The cars we loved.
The mid seventies may not have been a bright spot for the Big Three in America, but there were a few interesting cars to have come out of this dreadful era. For Oldsmobile, its 442 had become wildly popular. So popular had the 442 become, that Oldsmobile would market the ultimate version of the Cutlass with Hurst Automotive, a supplier of performance parts for the 442. The new special editions simply called the Hurst Oldsmobile launched in 1968 with a 390 hp V8 engine.
Although there was no Hurst edition every year, they did appear with an almost regular occurrence. By 1975 the federal government’s new EPA restrictions were taking hold of the automotive industry. The Hurst car for 1975 would be a departure from previous 70’s era cars in that it had a formal roof line derived from the Cutlass Supreme as opposed to the sleeker Cutlass S model. 75’ would be the last of the ‘Colonnade era hard top cars, but with a twist due to a removable T Top roof called the Hurst Hatch.
The Hurst Hatch was GM’s first use of a T Top and as such was troublesome in the Hurst Olds. The seals around the removable smoked glass panels leaked but could be stored in a pocket in the trunk when the weather was nice. Pontiac would refine the T-Top later in cars like the Trans-Am. Another feature of the top was a vinyl covering that obscured the rear quarter panel window. The resulting look was somewhat elegant compared to the last Hurst car.
Elegant was just fine because many of the teens of the 60’s were now looking for more refined cars that still had some muscle car youth appeal, but were not as rough around the edges. Camaros and Firebirds remained popular, but sales sporty intermediates like the Cutlass were increasing and the Hurst offered the best of both worlds. The Cutlass provided an agreeable amount of comfort and near luxury (if so equipped), while the Hurst influence promised some level of performance. This delicate balance was maintained mostly by keeping as much of the Cutlass intact as possible to keep costs down.
One example of keeping cost down was in the interior. Although the Hurst models did have a unique color combination, its sport console dash was no different from any run of the mill Cutlass Supreme. The 75’ Hurst Oldsmobile however was available with a distinctive black and white interior vinyl and velour interior. The exterior also came in either black or white with gold stripes and accents. The b/w theme was continued with the half vinyl tops accented and are accented by an aluminum band. Like other “A” bodied GM cars, the Hurst Olds featured swivel seats that allowed for easy entry or exit.

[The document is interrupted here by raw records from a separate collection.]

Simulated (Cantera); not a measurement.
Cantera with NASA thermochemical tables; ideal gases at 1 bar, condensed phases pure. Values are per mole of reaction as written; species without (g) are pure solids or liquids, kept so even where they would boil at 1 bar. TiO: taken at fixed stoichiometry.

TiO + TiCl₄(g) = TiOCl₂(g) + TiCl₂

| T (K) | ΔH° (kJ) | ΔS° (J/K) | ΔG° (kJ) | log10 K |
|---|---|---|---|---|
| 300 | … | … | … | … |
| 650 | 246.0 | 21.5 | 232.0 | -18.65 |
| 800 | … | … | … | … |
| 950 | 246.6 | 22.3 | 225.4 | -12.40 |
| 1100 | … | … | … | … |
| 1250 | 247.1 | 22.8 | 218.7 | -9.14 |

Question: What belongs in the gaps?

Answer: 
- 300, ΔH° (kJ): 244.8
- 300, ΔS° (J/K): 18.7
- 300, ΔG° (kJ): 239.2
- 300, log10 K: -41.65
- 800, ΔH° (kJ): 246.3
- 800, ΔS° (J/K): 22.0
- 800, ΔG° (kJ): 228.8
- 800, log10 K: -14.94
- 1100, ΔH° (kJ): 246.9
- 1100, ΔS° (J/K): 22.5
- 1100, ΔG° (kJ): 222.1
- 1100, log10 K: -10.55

As expected all cars came with the famous Hurst dual gate shifter managing a 3 speed automatic transmission. Depending on the engine choice your Hurst would come with GM’s smooth shifting Turbo Hydra-Matic 350 or 400. For a performance car, it might have seemed odd that these cars came with only an automatic transmission. Considering the more mature target market moving from older muscle cars, this made since.
Perhaps the biggest changes beyond the outwardly appearance was under the hood. The Hurst car was available with two V8 engine choices: a 350 or 455 (170 or 190 hp). Today this power range has become the norm for small four cylinder family cars. In 1975 it was considered high performance thanks to catalytic converters which were required for the first time. So emasculated was the V8’s power ratings, that it made do with a single exhaust. Forward thrust may have been hampered, but stopping was improved thanks to power front disc brakes vs. the standard car’s unassisted power brakes. Like all Cutlasses, the rear brakes consisted of drums.
Depending on the engine choice, your car was equipped with either the W-25 or W-30 handling package that consisted of a coil sprung suspension with unequal length upper and lower A arms all around. Both suspension packages featured front and rear anti-roll bars in varying thicknesses. That suspension rolled on special 15’ gold “Super Stock” rims that were large for the time.
Despite all the handicaps imposed by the EPA, the 1975 Hurst Olds was the bestselling Hurst up to that point. With sales over 2,500 units, it toppled even the highly revered 73’ model most sought after by collectors today. Even with the record sales, strangely, there would not be another Hurst Olds edition until 1979.